About 80 percent of the prisoners are women, who are most vulnerable to physical and sexual abuse by guards, who are all men.

Detainees can spend up to six years holed up without any right to an attorney or trial, according to the CHRD report.

The organisation documents all types of mistreatment meted out to women from different age groups, from adolescents to adults over the age of 50.

Wang, 60, was abducted from her home in the middle of the night by several men who imprisoned her in a hotel and beat her for three days before allowing her to call her family.

Her daughter was going to be forcefully sterilised by the government and Wang was planning to travel to Beijing to file a complaint. She was imprisoned to prevent her from doing so and to provoke her daughter to come out from hiding.

The authorities continue to deny the existence of such ad hoc prisons while officials keep on detaining people in order to maintain “social stability”, the report says.

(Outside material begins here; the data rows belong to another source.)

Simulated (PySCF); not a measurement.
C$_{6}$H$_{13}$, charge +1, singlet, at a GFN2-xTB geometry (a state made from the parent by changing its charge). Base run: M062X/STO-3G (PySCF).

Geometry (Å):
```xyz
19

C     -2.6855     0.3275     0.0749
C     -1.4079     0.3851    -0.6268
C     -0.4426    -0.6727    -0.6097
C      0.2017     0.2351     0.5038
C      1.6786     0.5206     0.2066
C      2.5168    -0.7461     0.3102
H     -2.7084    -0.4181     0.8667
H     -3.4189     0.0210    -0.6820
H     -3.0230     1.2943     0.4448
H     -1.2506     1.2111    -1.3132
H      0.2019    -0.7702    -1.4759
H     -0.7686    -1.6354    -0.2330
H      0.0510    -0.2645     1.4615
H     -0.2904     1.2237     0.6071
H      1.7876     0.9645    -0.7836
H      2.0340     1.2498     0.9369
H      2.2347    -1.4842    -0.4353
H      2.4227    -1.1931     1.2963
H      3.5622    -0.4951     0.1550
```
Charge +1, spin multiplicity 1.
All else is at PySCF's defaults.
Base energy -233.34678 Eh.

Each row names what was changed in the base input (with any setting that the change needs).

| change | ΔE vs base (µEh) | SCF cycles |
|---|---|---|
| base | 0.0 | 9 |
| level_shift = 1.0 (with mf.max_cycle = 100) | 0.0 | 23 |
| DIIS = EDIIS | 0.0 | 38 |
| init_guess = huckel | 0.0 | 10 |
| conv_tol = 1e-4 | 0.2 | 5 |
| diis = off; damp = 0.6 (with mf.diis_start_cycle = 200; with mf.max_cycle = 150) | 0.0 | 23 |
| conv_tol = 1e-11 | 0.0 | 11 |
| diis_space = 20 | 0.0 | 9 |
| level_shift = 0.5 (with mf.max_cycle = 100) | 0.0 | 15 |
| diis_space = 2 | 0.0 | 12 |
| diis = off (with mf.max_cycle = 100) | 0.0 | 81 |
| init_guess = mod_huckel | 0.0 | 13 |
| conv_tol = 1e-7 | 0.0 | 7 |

The number of black jails has increased since the government’s re-education camps, where anyone could be held captive for a maximum of three years without trial, were closed in 2013 following reports of extreme torture in these centres.

Gai Fengzhen, 57, spent many years imprisoned in black jails in Beijing and in her native Lianoning province for petitioning against police inaction and favouritism.

She recalled days when she was given stale bread and salt water to eat, which caused her to vomit blood, and spent months in a cell with her hands tied above her head and feet chained to the ground.